July 16, 2023, 7th Sunday After Pentecost. Sermon preached by Rev. Katie Holicky
7/16/23 Matthew 13:1-9,18-23 Rev. Katie Holicky, Assistant Rector
It was impossible for me to read this passage from Matthew and not go right out to my garden, also known as “the farm” in our house, crouch down and examine the soil where my now rather large vegetables and herbs are bursting forth. Learning how to grow food and grow food well is a huge passion of mine. It feels like a life skill that I should have. Knowing how to grow food means many things. It means we lessen our chances of going hungry, and that we are also more closely connected to the divine creation our food is part of. Each year as we creep out of the clutch of frigid February and into March, I begin to make the farm plans. I sketch up different ways to set up the space with our various raised beds and containers. I think about what types of food I know how to grow that we will grow again (tomatoes, peppers, herbs, lettuce), and what types of food I have yet to try but really want to get familiar with (this year it’s, sunflowers to harvest the seeds, pumpkins, winter squash, and potatoes).
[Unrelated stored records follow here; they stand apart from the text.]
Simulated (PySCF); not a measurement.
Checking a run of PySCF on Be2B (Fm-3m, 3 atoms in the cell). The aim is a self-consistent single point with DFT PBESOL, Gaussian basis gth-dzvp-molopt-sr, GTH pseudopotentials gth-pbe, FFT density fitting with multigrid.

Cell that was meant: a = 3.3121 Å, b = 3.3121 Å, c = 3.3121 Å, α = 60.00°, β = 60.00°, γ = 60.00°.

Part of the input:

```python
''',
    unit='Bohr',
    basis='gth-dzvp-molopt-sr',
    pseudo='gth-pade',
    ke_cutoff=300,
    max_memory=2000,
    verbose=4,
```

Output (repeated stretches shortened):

Each year as I sit down and dream about what I will grow I eventually come to the moment where I have to think really clearly and do some research on how to grow it. Every couple of years I reinvest in some really good soil, which my Grandma would say comes from the garden center whereas dirt comes from outside, and this year I did a lot of research about what type of plant food I needed for the various things in our garden. I spent many weeks in April and May cleaning up our growing space and prepping the containers. Many trips to Skillins to get a good container mix of soil and many conversations with Skillins staff over plant food options. I find that the time I spend getting the dirt ready is probably some of the most sacred. It is not just the aching back that stands out to me. It is the act of crouching down, thinking about what this particular container needs to meet with success, and mixing the soil, sand, compost, and plant food in at the proper amounts. It is this time where I have to slow down and trust that building out this good foundation is just as important, if not more so, as putting the seedlings in the ground and tending to them over the season. My biggest lesson in all of my years of growing food has been that good soil, the right space, and taking my time moving through the process is what fosters the most growth and fruit.
Today, Jesus tells us the same thing is true for our faith and the work we do for and with God. Here in Matthew Jesus has begun speaking in parables as he faces growing public opposition (TBC, 302). One writer in the commentaries notes, “…even as the parables are instruments and expressions of judgment, they also are meant to disturb the everyday rationality of their audience and lead those who will listen to a place where they may discern what God is doing. Jesus’ parable thus hides the reign of God from those who see but reject it, even as they reveal to those who listen ‘what has been hidden since the foundation of the world’” (TBC, 302). Jewish scholars examine this text and suggest that here we can see that the “sower” refers to Jesus and that “sowing” is related to doing the work of God (JANT, 25). Jesus is finding creative ways to teach people about the reign of God when it is becoming unsafe for him to blatantly speak out against the empire and status quo of the religious leaders who serve the empire and not the people of God.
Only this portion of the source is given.